PORTLAND, ORE. – Taking a proactive, collaborative approach with its suppliers, food services provider Sodexo has created a non-proprietary portfolio of manufactured whole grain-rich products that has resulted in meal counts surpassing those prior to the implementation of the Healthy Hunger Free Kids Act.
In a June 24 presentation at the Whole Grains Summit 2015 at The Nines hotel in Portland, Lisa Feldman, director of culinary services for the Sodexo Education Offer Development Center, Germantown, Md., discussed how her perceptions of the school food service environment have changed and how Sodexo has established partnerships that have proved successful in getting more whole grains to students.
“As a chef, being in schools has been very, very interesting,” Ms. Feldman said. “When I first entered the school environment I sort of marched in and said, ‘I know how to cook. I know what to do. I can fix you.’ They didn’t know they were broken, but I thought they were. I went in gung-ho and was like ‘These are all the great things we’re going to do,’ and they were like, ‘Yeah, you can’t do that here. You don’t know what you’re talking about.’”
She likened being a chef in schools to learning Spanish language skills over many decades in preparation for being dropped by plane into Spain and being able to speak fluently, and then getting on that plane and being dropped into the Sudan instead, where nothing you had prepared for will help you at all.
“It’s been a very big learning curve, and I think it’s been a learning curve for a lot of our school environments as we’ve started to transition to more whole grain products,” Ms. Feldman said.
In moving quickly to make products at least 51% whole grain-rich by weight in 2012-13, and then moving to 100% in 2014-15, Ms. Feldman said there have been a number of unintended consequences.
First, there was a rush to market without the proper time for culinary development and sensory testing.
Second, some companies did not convert until much later in the two-year conversion process and lost market share.
Third, there were massive shortages in the 2014-15 school year because of a shrinking pool of products.

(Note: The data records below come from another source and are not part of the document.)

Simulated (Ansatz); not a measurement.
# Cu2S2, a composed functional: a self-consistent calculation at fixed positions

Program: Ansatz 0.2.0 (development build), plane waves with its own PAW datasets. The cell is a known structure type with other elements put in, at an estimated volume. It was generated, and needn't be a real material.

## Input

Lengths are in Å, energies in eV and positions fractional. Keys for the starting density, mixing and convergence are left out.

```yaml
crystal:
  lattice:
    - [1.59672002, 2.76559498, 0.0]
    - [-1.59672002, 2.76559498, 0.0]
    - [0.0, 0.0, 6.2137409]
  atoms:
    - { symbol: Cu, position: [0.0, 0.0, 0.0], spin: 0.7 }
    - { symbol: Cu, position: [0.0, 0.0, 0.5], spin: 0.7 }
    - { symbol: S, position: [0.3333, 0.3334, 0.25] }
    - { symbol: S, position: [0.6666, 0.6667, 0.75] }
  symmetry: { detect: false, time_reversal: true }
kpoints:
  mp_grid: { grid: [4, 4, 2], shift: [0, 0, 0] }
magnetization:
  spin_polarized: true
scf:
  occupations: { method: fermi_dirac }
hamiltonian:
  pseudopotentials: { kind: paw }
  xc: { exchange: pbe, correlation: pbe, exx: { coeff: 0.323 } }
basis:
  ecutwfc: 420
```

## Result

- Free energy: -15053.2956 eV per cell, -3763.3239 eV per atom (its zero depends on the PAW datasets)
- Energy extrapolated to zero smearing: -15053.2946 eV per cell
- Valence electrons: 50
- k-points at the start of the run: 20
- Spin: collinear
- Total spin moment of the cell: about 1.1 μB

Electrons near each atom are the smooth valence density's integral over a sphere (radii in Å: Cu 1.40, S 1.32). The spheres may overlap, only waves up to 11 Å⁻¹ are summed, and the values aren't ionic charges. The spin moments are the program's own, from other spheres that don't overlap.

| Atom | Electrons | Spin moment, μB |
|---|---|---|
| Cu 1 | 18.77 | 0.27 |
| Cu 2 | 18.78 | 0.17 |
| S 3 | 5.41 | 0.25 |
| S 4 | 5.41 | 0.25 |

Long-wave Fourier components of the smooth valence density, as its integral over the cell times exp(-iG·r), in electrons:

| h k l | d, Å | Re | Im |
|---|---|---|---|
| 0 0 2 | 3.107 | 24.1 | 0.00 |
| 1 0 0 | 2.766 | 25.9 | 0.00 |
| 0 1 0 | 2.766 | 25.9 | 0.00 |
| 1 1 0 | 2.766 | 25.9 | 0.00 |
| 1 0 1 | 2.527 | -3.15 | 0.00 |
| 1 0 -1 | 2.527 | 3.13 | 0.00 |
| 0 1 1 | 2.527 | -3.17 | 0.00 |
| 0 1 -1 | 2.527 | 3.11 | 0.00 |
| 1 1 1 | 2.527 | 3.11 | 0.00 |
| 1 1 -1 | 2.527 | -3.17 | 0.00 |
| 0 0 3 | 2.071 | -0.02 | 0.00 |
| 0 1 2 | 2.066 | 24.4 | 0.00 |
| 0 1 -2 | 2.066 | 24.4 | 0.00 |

Finally, the waiver process introduced in 2014-15 and new proposed legislation did not define a solution.
Sodexo, though, found its solutions through several partnerships with grain-based foods companies.
One of the first companies that Sodexo worked with was Rich Products Corp., Buffalo, N.Y. The first whole grain product they pushed out into the market was a whole grain-rich pizza crust that was a sheeted dough.
“It failed miserably,” she said. “We refer to it lovingly as Pizzagate 2012. We went to Rich’s and said ‘This is a disaster,’ and they said ‘You’re not wrong.’”
To fix the problem, Rich’s sent food technologists across the country to all Sodexo’s accounts to work with the lunchroom personnel to make sure they were pulling the dough out in time to let it rise, and that they were not doing all the things that you may do to reduce the quality of a product.
Ms. Feldman said the product was rereleased this year with changes.
“We’ve seen much more success with the dough,” she said. “Our numbers in terms of participation have gone up above what they were before conversion happened.”
She said Rich’s also has developed breadsticks, a dough ball and a flatbread, which Ms. Feldman called her new favorite product.
“It’s delicious, it’s affordable, and it makes great sandwiches and flatbread pizzas,” she said.
When Sodexo first launched its tortillas it had major issues. Ms. Feldman said they were sticking, they couldn’t get them to roll, and they were breaking. The company did a lot of work with Dallas-based Mission Foods to correct the problems, including sensory testing with children. As of 2015, Sodexo has converted completely to Mission’s Hearty Grain Ultra tortillas and has received positive responses to the product.
Calling it one of her “favorite” success stories, Ms. Feldman discussed Sodexo’s work with ConAgra Foods on pasta.
|Lisa Feldman, director of culinary services for the Sodexo Education Offer Development Center.|
“One of the huge issues we have with pasta is that it falls apart after you cook it,” she said. “It has been very hard to convert people to whole wheat or whole grain pasta because typically a lunch period for kids is about 20 minutes. So if you think about it, you have kids running through the line, grabbing whatever they can grab. Their priority is not eating, it’s actually socializing. Then you have them eating very quickly and heading back to class. It’s one of the most unfortunate things about school lunches – is how short the lunch period is.
“Because of that, you don’t have time to do things that you would hope would happen in that food service environment like batch cook. If you only have 20 minutes between files of kids coming through, you’re going to cook all your pasta ahead and hold it.”
The problem, she said, is when you do this the cheese and pasta becomes like glue after about 20 minutes.
By partnering with Omaha-based ConAgra and looking at some of the successes in soups containing pastas, Sodexo found that including egg whites helped stabilize the structure.
“We worked with ConAgra on a 4% egg white solution that has enabled us to hold pasta for up to 5 hours without any change in texture, which is quite amazing,” she said.
Even with his success with Rich’s, Mission Foods and ConAgra, Ms. Feldman said Sodexo is not content to stand pat. The company also is looking at what she called “the next frontier.” She said the company has had a hard time working in intact whole grains, but has partnered with Indian Harvest, Bemidji, Minn., to try and achieve a “big win” for school food service.
Sodexo and Indian Harvest have created “shaker cups,” which are plastic cups that feature intact whole grains at the bottom with vegetables and lettuce at the top. All children need to do is pour the salad dressing in and shake the cup up.